LONDON (Reuters) - Telecoms operator Orange is launching a renewed global push in the business market, hoping to edge out rivals as companies hit by the global downturn review costs and contracts, two executives said on Friday.
“For the first time in quite a while, big customers are looking to move and reevaluate what they’re doing,” Paul Tollet, the vice president of Business UK, told Reuters in an interview.
Head of Enterprise Jacques Demael said the group had seen some slowdown in usage and roaming, but that companies were not drastically cutting back on giving mobiles or blackberry email devices to existing staff. Where companies slash jobs, however, it does affect telecoms providers.
Dutch telecoms group Royal KPN NV, the first European telecoms company to report full fourth-quarter results, said earlier this week that it had seen a slowdown in new projects at some corporate customers and voice roaming revenues from when users travel abroad.
The executives at Orange, which is owned by France Telecom, agreed and said the take-up of more innovative and advanced projects could also be affected, but added they were not seeing disconnections on a mass scale.
Orange sees scope to sell more video conferencing systems to multinational groups who are cutting down on travel.
“What we’re seeing in the current climate, and it really has heated up in the last 10 to 12 weeks, is a lot of the customers are really going back to the basics and asking if they’re getting good value,” Tollet said.
Tollet said that mobile and fixed-line phones were now seen as a utility and a must-have device, and that even companies that were known to be struggling were still paying their bills.
“We are not seeing disconnections, we are not seeing companies downsizing necessarily their fleet of handsets, unless of course they’re laying off lots of people,” Tollet said.

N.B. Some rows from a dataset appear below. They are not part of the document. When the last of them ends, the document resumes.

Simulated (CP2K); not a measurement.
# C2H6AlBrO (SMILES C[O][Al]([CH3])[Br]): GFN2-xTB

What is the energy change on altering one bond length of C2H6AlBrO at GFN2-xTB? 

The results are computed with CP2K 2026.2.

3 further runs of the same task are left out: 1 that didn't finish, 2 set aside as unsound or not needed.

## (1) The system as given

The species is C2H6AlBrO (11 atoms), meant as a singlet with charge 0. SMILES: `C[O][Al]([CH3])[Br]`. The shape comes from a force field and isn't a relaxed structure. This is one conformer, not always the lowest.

“(But) we are beginning to see a slight slowdown in usage, so certainly people are using their phones less, people are travelling less, so roaming is definitely down.”
Demael agreed: “The trend today is that people are cautious but they are not slashing by 30, 50 percent,” he said.
Orange would look to target the small to medium size businesses in emerging markets such as Africa and Eastern Europe and would produce more marketing and continue to invest in new research and design, Demael said.